Social Media for businesses: 3 things to try, 3 things to avoid
When I held my workshop at the pr 2.0 conference in Munich I realised too late that I had chosen a confusing title. The workshop was supposed to be about creating social media platforms for small to medium sized businesses, how to offer them incentives to join into the discussion, and how to give them tools to stay in the loop about the crowd. But through memetic mutation I soon became "the guy who talks about social media for small businesses" and the room was filled to the last seat. I quickly refreshed the participants on crowd relationship management and skipped the case studies and rest of the workshop to focus on their questions.
Front and center of course was the question "How do I start conversations about my business?" And the answer is simple: you don't. At least not via social media.

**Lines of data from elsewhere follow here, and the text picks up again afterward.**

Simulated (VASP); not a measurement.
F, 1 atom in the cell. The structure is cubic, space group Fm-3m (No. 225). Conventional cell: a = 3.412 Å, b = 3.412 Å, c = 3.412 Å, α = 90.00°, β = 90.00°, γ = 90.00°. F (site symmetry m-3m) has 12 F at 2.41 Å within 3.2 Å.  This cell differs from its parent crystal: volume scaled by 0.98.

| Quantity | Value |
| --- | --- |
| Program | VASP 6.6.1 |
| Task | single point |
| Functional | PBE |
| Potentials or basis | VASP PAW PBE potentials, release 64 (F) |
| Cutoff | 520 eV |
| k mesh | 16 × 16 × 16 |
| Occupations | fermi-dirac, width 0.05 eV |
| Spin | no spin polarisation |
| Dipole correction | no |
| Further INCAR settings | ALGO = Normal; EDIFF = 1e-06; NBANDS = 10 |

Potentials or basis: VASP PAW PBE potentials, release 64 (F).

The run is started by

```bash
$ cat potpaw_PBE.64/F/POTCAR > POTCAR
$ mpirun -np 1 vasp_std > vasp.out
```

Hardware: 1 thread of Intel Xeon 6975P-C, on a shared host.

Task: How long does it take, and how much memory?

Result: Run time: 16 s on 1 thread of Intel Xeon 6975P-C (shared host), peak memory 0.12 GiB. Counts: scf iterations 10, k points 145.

If there is one rule I'd like to impart, it is this: You don't want to contribute to the white noise that is sweeping the social network, be it what people had for lunch or press releases disguised as news. It's a waste of your time and money. Worse, every time you post something that nobody cares about, you lose followers you worked so hard to gain. Grey pointed this out in a recent article on their german language blog here , based on a study done by ExactTarget here . The number one reason people stop following you on facebook? Because you post too often (close second: they don't care what you have to say)!
What you do want to do is contribute in a meaningful way, and this can be achieved by selling a remarkable and useful service or product. Yes, the rules haven't changed in that regard. People must want your product; that is where the conversation has to start. Or they actively dislike it and you improve it. Either way, they have to take note of you through your product. No medium is as good at ignoring you as Social Media are, even if your product is great but you choose to lie about it.
What if you're too small to be talked about at all? What if people don't take note of your product or service?
Try these strategies:
1. Face-to-face
Find potential fans, introduce them to your service or product, send them a freebie. Preferable targets are people who talk a lot on blogs and social media and who have considerable reach. Just give them your product, don't be stingy, and don't set any kind of rules. Ask them for their honest feedback, and tell them you'd not only don't want to censor them, you actually encourage talking about product. Use the feedback to improve your product. Start locally, on a person-to-person level.
2. On your website
Always start by offering something for free - free cookies, free advice, free information. You need to have enough so you can give something away for free though. If you don't, get more. You are not ready to face the market if you run out of free advice halfway through.
3. Build trust.
If you're trying to convince somebody in real life of your services, do you wander around downtown and talk to strangers in order to promote your business? Would you hire somebody (lawyer, IT guy, designer etc.) off the street? No, you build trust, usually by listening for people around you who could use your service and by offering it to them. Don't rush into anything. Make small promises and keep them.
If you do get started on social media, it is important to keep away from a few common pitfalls:
1. Don't post too often
As I mentioned earlier, you actually lose followers by bothering them too often with things that aren't relevant to them, even if they seem relevant to you. You are not your followers.
2. Handle criticism professionally
Don't get personal, even if the comments under the shroud of anonimity may seem overly polemic to you. Don't gloat when you've proven someone wrong. Always, ALWAYS be polite and professional. Thank people for their feedback, even if you personally think it's a meaningless rant. Let the community sort it out.
3. Don't be fooled by follower counts
Followers can be bought, plain and simple. There will always be plenty of spam accounts out there that will be willing to follow you if you follow them. Don't. If you must, count only those followers that you can confidently assign to one of the categories of crowd relationship management.
To summarise: Despit the insistance of one participant, Social Media offers a new way to communicate with the crowd, not a silver bullet that makes marketing easy and free. Have a great product that people actually want and be honest about it. The feedback you will get will not only help you shape your message, but even your product. The goal, as Seth Godin points out here is to be considered essential and priceless, and no marketing beats a great product.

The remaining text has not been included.